I asked my guide how many years it was since any excavations had been made there, and he told me twenty or thirty. There were grown men in the village, he said, who remembered seeing the work in progress when they were boys. The excavations that were made were under the direct supervision of Senhor Sarmento, a learned and poetic citizen of Guimarães. Until then, all of this wonderful place was buried with earth and deéris, except possibly the upper parts of the towers or castros. These are three in number. A venerable cork-tree has grown up within one of them, and a stone cross has been erected near by, as has also a tiny Roman Catholic chapel, to which the peasants make yearly pilgrimages.
Citania belongs to what is called the prohistoric period; that is, the prehistoric age immediately preceding the arrival of the Romans in the Spanish peninsula, after which there came about in many cases what Senhor J, Leite de Vasconcellos (the most authoritative Portuguese archaeologist) calls the Romanization of the castros. It is well known that when the Romans invaded the district which they afterwards called the province of Lusitania, they found many of these castros or fortified villages, — almost always on the tops of high hills and usually near mountain streams. On the Monte of Sabroso, almost directly opposite to Citania, is another such castro, where as yet no extensive excavations have been made, although Dr. Sarmento unearthed there several objects of bronze, among which was a bracelet of Celtic design and a small axe-head of polished stone.
I loitered as long as possible on the Citania Hill, taking photographs and measurements. Then I picked a few sprigs of purple heather that lived in the footsteps of prohistoric man, and we started down.
III
The treasures of Citania have been removed to the museum of Guimarães, now in process of erection by the Society of Sarmento. At present they occupy the old cloisters and courtyard at the back of the new building: tombstones, graven signs and symbols, disks of stone, stone tablets, and small stone figures.
At Guimarães I fell in with a particularly satisfactory guide, a lad of about eighteen, dirty and ragged, a bom rapaz who happened to remind me of one of my best friends at home. He took me to see the old castle where Affonso Henriques had lived, both as duke and king (for Guimarães saw the birth of the Portuguese monarchy); he showed me too the baptismal font of Affonso Henriques, the little Gothic memorial of Wamba the Goth, the ancient Camara or town hall, and the home of Dr. Sarmento. Portuguese of the lower classes are most courteous to strangers; more so than their so-called betters. They are curious, of course, and not infrequently amused by the ways of the “mad English " (no distinction ever being made between English and Americans), but they are always courteous. Furthermore, they have not yet discovered the process of emptying the sojourner’s pockets. Indeed, one gardener whom I came across down in Alemtejo goes on record for actually refusing a tip; and I made the journey from Porto to Bom Jesus, drove from Braga to Guimarães, with the extra distance and attention necessary to the ascent of the Citania Hill, and returned from Guimarães to Porto, paying in tips the magnificent sum of about two American dollars in penny and ten-cent doles. To the bom rapaz I gave half a dollar, which ensured me his complete protection until the train pulled out of the station. For me he utterly discarded his associates of a lifetime, and laid in wait for hours at the hotel entrance. When I appeared, he came toward me like a skipping faun. He smoked cigarettes incessantly, with a prosperous air that I knew my five hundred reis had procured for him. So boastful of me did he become, that he proclaimed abroad my largess, as a result of which one of his townsmen approached me diffidently at the station, to tell me in an entirely friendly and disinterested manner that I had given too much money to the bom rapaz for his services. Doubtless I had.

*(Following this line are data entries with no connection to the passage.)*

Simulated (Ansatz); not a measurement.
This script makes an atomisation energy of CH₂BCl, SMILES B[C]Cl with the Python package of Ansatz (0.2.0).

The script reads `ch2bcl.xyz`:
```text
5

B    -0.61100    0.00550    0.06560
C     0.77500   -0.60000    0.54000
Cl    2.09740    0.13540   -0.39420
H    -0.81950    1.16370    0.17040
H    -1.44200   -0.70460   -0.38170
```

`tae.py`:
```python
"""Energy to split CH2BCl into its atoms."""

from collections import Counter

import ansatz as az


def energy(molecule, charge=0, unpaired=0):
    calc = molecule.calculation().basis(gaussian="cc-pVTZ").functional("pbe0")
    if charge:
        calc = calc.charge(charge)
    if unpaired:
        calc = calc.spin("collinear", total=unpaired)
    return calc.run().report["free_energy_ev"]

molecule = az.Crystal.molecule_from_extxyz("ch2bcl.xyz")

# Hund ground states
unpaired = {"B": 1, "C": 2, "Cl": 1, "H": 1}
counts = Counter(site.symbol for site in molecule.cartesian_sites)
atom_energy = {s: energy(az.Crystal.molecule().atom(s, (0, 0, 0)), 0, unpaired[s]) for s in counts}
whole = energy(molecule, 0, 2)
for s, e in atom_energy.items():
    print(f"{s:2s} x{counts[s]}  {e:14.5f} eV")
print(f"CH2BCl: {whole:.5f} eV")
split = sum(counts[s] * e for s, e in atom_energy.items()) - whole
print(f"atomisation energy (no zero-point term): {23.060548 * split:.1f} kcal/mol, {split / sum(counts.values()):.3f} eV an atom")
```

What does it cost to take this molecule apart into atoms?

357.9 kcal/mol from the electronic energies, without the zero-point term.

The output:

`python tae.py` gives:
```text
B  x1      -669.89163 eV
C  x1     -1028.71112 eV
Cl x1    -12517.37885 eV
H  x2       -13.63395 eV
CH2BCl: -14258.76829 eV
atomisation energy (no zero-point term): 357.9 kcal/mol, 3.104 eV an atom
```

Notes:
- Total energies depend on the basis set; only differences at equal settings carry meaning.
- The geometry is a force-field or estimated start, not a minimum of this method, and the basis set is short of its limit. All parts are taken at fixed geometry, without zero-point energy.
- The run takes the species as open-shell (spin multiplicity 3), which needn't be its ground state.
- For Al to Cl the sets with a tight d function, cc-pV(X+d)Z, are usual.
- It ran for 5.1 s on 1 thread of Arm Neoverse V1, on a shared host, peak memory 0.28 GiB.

Not Solomon in all his glory, not William Beckford, who captured Portugal with his personality, his wealth, and his French cook, could have had a more triumphal progress through the countryside than I had from Braga through Guimarães. I was considered a female Crœsus of erratic but harmless methods; and, as whatever I did or wanted meant a little gain to some one of them, they humored me to the top of my bent. It is pleasing to feel like a goddess once in a while, and a rich one at that! But it is difficult to remain for any period on the pedestal. Fortunately, my time was extremely limited, and in the railway carriage — which I had entirely to myself — I underwent the necessary metamorphosis, reaching Porto an ordinary mortal once more — dusty and tired and hungry and humble of spirit.
Another interesting region in the north of Portugal is that extending from Vianna do Castello up to Gontinhães. Vianna do Castello is a very old city, and, on the heights called Santa Luzia de Britonia, are the ruins of other castros. Historians mention this region of Santa Luzia as being a somewhat extensive one, and tell of a northern castle as well as of a southern. The Santa Luzia of Vianna do Castello is undoubtedly the southern one; the one to the north is not so easily located. But it can be found, by careful questioning of the country people and local authorities. It is called to-day the Castro dos Mouros, and stands on the peak of Terrugen, that rises yet higher than the hillside of Matamça, where are the remains of the town of Cividade and the tradition of a great battle between the Moors and the Goths.
This part of the province of Minho is wrapped in dim traditions of battles. Where now stands the little chapel of San Braz, in its peaceful circle of venerable olive trees, there is said to have been a mighty conflict between the Romans and the Lusitanians; or, according to some, between the Lusitanians and the Moors. The Lusitanians called a battle azar, and unto the present time the valley in which stands the chapel of San Braz is called Balthazares, from Valle d’Azares.
Following the valley road — all this locality can be tramped over in a day — one comes to a garden where, behind massive stone walls, stands the beautiful dolmen of Gontinhães. While we do not need it to convince us that we are, indeed, upon historic ground, it is the final association; carrying us back into the remote ages before the Goths and the Moors fought, before the Romans and the Lusitanians fought, to a time when a primitive people were in possession of the fair and much desired land.
Yet, in spite of dolmens and Roman remains, the feeling of this northern province of Portugal is distinctively Gothic, and of the early kingdom — unlike Alemtejo, which is as distinctively prehistoric, Roman and Moorish. In spirit one dwells more with “the wolves of the north,” as St. Jerome called the Gothic and Vandal hordes; the fighting personality of Affonso Henriques; the prowess of the Cid, who was knighted in the mosque of the Portuguese town of Coimbra; the Crusaders; and the churchly records.
But all of fair, forgotten Portugal — old and new, north and south — inspires a memory of the line from one of Camoen’s least translatable sonnets:
(Perpetual home-sick longing of my soul.)